As the day I head to D.C. for pre-departure orientation gets closer and closer, reality is starting to set in! Luckily, at this point I have managed to sort out all of my packing and have bought most of the extra odds and ends I need before I head to Himeji. However, now my focus of panic has changed from all of the objects I need to all of the skills I need. i.e, I really need to brush up on my Japanese!
Although, I must admit, for someone interested in learning a new language, I am really lucky to attend a university like Carnegie Mellon. One of the things I am most glad about in my choice to attend CMU is one that never even occurred to me before I moved in as a freshman. CMU has an incredibly high volume of international students (students who come from countries other than the U.S.). According to U.S. News, the average American college has about 5% international students, whereas CMU has 17% (this number is actually a lot lower than I thought it was going to be). The reason I’m glad about this, well, firstly is that I went to a high school that was pretty homogenous in terms of ethnic as well as socio-economic background. It was really nice to come to college and be met with so much diversity in terms of worldview. However, it’s also awesome being at a school where so many students are able to speak more than one language!
At CMU, there is no language requirement. However, many students decide to take language classes, due to genuine interest. College-level language classes are not easy at all; Japanese courses at CMU have substantial homework every night (at least 1.5 hrs minimum, even when I am completely focused), and multiple assessments per week, both written and oral. Language classes at CMU are not “fun” or “easy” by any means. However, many students at CMU still commit to taking language classes.
I think this is because at CMU there is a good understanding among all students that to be a valuable member of the world today, you can’t just be focused on what is contained in your own local or national bubble; you have to be globally-minded. CMU is genuinely diverse in terms of students’ nationalities, ethnicities, beliefs, socioeconomic backgrounds, etc, and so an inherent requirement of being a student at CMU is being able to interact with people who are totally different from you. And understanding more than one language is hugely helpful in that!
I started studying Japanese in middle school, but never really considered studying Japanese as a key part of my education until after I came to college. I think the Carnegie Mellon environment is really responsible for my realization that I actually care about studying world languages and cultures. Last fall I made the decision to declare a second major in Japanese Studies, even though it means I have to overload on credits every semester until the end of my undergraduate career.

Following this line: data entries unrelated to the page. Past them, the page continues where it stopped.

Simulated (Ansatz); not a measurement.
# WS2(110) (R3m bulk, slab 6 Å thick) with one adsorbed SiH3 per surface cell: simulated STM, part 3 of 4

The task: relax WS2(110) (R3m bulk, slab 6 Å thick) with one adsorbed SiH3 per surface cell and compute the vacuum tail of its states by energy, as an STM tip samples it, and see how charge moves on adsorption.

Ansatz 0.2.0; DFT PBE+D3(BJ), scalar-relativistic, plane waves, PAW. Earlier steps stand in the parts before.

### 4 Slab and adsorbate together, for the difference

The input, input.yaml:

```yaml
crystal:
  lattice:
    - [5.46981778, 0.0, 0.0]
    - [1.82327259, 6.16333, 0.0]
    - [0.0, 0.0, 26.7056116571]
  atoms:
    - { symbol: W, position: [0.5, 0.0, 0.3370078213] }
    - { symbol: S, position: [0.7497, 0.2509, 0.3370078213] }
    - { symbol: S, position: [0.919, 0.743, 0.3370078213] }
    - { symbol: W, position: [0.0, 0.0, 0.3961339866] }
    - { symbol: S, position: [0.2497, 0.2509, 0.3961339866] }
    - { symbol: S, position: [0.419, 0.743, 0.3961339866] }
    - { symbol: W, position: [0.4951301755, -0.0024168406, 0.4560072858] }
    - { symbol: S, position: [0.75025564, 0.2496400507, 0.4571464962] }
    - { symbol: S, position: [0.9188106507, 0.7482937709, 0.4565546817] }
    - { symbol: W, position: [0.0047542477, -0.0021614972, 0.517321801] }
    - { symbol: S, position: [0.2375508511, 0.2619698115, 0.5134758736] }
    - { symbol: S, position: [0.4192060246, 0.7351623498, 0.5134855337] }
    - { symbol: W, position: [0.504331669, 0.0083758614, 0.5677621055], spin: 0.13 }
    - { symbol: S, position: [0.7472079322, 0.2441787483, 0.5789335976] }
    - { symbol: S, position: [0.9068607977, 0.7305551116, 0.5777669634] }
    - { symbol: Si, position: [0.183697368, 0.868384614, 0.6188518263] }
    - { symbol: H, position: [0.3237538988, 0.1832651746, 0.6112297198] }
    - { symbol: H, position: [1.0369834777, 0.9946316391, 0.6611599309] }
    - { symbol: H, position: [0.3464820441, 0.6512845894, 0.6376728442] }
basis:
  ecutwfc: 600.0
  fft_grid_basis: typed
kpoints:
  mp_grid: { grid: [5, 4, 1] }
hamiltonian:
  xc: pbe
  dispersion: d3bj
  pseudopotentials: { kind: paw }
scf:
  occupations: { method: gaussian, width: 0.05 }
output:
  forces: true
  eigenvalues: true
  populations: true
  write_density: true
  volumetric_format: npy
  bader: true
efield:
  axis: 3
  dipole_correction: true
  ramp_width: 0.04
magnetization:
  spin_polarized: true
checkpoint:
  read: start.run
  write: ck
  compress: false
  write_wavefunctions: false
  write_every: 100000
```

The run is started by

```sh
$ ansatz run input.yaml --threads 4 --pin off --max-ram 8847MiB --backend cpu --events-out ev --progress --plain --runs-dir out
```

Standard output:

Luckily, for the next few days my friend will be visiting, who conveniently just so happens to be bilingual in English and Japanese. Sometimes at school we decide, “we will only speak in Japanese during dinner today, no matter what!” I think we will have to vow to only speak Japanese for the entire time he’s here! I definitely need to take advantage of the opportunity to refresh my speaking skills before I head off to D.C. next week.
If you are reading this and you are currently learning & studying a language, I really recommend this website, Lang-8. It’s a really great little website where you post short journal entries in the language you are studying, and then native speakers of that language make corrections for you! In turn, you are supposed to help other students learning your native language (English, for me), by making corrections on their journal entries. It’s a great, low-pressure, easy-to use language learning platform where you can get input from other people your age!
Lastly, I want to apologize for how text-heavy this blog has been so far! I promise once I actually arrive in Japan I will be posting loads of photos. I just got a new camera and have been trying to figure it out.